The Schiller Institute Chorus of Eastern Massachusetts held a breakthrough concert event on Nov. 22, featuring the chorus, soloists, poetry, and ideas of peace, on the 61st anniversary of JFK’s assassination.
Jen Pearl opened the event with a powerful speech situating the current danger of nuclear war, and the need for insightful leadership from America. With a few quotes from Kennedy’s June 10, 1963 peace speech at American University in the height of the Cold War, the audience was able to witness the power of that quality of insightful leadership.
The chorus then presented the canon “Dona Nobis Pacem” and Felix Mendelssohn’s “How Lovely Are the Messengers.”
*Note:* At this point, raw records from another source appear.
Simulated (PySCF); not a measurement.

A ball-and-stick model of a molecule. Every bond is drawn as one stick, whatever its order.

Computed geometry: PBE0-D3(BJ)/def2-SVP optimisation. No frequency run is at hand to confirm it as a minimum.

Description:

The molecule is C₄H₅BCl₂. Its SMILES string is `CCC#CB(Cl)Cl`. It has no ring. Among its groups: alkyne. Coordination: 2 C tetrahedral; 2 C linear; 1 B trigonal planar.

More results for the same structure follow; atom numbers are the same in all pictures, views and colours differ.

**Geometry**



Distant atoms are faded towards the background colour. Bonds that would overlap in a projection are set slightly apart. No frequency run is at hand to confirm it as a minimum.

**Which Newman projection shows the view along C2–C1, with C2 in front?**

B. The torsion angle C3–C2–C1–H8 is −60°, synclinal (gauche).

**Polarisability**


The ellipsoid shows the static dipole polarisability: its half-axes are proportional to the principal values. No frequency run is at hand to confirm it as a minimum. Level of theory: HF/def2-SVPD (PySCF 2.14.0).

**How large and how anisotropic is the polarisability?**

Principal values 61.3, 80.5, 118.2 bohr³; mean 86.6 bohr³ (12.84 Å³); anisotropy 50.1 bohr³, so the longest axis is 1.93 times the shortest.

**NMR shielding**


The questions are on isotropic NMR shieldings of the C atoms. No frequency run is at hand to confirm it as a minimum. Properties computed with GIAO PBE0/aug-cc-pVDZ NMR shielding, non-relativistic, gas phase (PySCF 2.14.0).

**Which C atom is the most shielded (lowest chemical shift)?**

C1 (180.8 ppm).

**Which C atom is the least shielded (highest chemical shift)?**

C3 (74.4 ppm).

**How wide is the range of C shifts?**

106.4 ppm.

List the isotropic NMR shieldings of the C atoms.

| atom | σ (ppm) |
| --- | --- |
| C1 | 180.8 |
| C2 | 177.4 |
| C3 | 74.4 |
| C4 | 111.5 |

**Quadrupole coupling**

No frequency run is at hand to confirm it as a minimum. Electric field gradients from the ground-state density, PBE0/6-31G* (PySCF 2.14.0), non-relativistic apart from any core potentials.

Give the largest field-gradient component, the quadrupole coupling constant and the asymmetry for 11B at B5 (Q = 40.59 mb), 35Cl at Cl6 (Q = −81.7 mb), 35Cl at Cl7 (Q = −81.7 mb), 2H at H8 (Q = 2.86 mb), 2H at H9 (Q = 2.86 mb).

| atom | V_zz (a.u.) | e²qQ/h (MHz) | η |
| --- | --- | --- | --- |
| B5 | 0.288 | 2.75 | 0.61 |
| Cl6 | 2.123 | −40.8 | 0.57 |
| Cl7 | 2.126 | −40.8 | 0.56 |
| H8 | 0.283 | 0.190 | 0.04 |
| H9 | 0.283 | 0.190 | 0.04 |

Bill Ferguson then rose to say a few words on Schiller, the current political climate, the role of the Schiller Institute, and the harmonious quality of insight required to shape history in such a dramatic world situation. He gave the audience a glimpse at the unifying characteristics of all the musical and poetical works they were about to hear, by very poetically discussing the themes of the yearning for freedom, the striving for a more meaningful life, and the quality of hope required to intervene in history. His focus on the Schillerian concept of the Beautiful Soul was accentuated by reciting the moving conclusion of Schiller’s “Hoffnung” in English. Very moving indeed, the audience was left with a powerfully punctuated: “...We are born for that which is better.”